SAN FRANCISCO – The very technology that the Unabomber railed against during his murderous spree was used Thursday to help some of his victims.

An unusual online auction of Ted Kaczynski’s personal items that ended Thursday garnered about $190,000 for his victims and their family members. They want the so-called Unabomber to pay for the 16 explosions he set off that killed three and injured 23 others across the country.

Kaczynski’s personal journals fetched $40,676; the iconic hooded sweat shirt and sunglasses depicted in police sketch artist renderings accounted for $20,025; and his handwritten “manifesto” sold for $20,053. Other popular items included $22,003 for the Smith Corona typewriter seized from the cabin and $17,780 for his autobiography.

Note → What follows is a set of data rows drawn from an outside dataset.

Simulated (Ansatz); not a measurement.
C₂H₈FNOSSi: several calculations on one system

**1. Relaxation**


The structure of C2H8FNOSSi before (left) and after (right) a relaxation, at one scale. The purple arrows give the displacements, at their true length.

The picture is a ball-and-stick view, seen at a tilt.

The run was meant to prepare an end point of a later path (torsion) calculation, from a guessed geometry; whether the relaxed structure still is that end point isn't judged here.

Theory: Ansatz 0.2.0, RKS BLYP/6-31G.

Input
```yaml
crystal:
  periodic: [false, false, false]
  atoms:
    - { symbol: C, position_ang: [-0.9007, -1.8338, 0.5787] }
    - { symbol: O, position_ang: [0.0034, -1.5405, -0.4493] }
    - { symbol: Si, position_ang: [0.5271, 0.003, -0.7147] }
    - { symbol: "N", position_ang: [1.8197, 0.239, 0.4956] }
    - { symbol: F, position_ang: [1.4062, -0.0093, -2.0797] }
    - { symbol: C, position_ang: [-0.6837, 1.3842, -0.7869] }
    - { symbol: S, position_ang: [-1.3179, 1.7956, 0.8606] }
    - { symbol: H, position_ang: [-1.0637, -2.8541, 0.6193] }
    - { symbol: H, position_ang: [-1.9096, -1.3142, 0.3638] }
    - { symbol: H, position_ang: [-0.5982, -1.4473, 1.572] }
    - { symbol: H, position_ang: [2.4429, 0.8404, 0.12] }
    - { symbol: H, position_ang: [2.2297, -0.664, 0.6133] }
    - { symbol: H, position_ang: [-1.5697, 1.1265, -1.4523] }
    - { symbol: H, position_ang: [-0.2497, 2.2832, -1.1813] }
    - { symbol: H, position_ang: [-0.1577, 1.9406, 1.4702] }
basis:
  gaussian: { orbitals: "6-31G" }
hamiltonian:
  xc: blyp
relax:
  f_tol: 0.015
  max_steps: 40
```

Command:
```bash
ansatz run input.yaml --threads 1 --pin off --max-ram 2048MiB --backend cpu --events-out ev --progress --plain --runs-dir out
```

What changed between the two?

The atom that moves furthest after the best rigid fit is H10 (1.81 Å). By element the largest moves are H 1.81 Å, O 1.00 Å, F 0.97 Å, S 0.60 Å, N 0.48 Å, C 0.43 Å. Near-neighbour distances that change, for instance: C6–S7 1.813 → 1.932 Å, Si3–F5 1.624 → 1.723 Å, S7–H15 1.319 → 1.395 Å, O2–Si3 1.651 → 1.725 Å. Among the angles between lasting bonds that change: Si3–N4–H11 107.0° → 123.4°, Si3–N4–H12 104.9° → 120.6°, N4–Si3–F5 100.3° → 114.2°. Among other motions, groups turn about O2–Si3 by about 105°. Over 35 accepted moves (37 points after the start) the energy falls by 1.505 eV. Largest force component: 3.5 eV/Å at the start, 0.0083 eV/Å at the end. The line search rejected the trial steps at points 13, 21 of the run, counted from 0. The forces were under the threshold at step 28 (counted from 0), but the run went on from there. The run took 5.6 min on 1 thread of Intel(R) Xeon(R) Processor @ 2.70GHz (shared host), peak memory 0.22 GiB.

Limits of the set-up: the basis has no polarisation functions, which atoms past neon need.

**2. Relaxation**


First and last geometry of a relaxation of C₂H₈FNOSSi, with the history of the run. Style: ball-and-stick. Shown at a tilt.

The auction was a culmination of a seven-year legal battle designed to block Kaczynski from regaining ownership of the property seized from his remote Montana cabin during a 1996 raid.

Kaczynski, representing himself in court, demanded return of the property so he could donate it to the University of Michigan, his alma mater. But because Kaczynski was ordered to pay his victims $15 million, the 9th U.S. Circuit Court of Appeals ordered the property auctioned.

John Hickey, a consignment director at Dallas-based Heritage Auctions, said that several types of collectors could be expected to compete for the items.

“People who deal in historical events and lean toward the bad guys will be interested in this stuff,” said Hickey, whose company auctioned off a poem written by Lee Harvey Oswald and the infamous wooden gun John Dillinger used to break out of jail.

Kaczynski “has also crossed over into pop culture and will attract those collectors,” he said.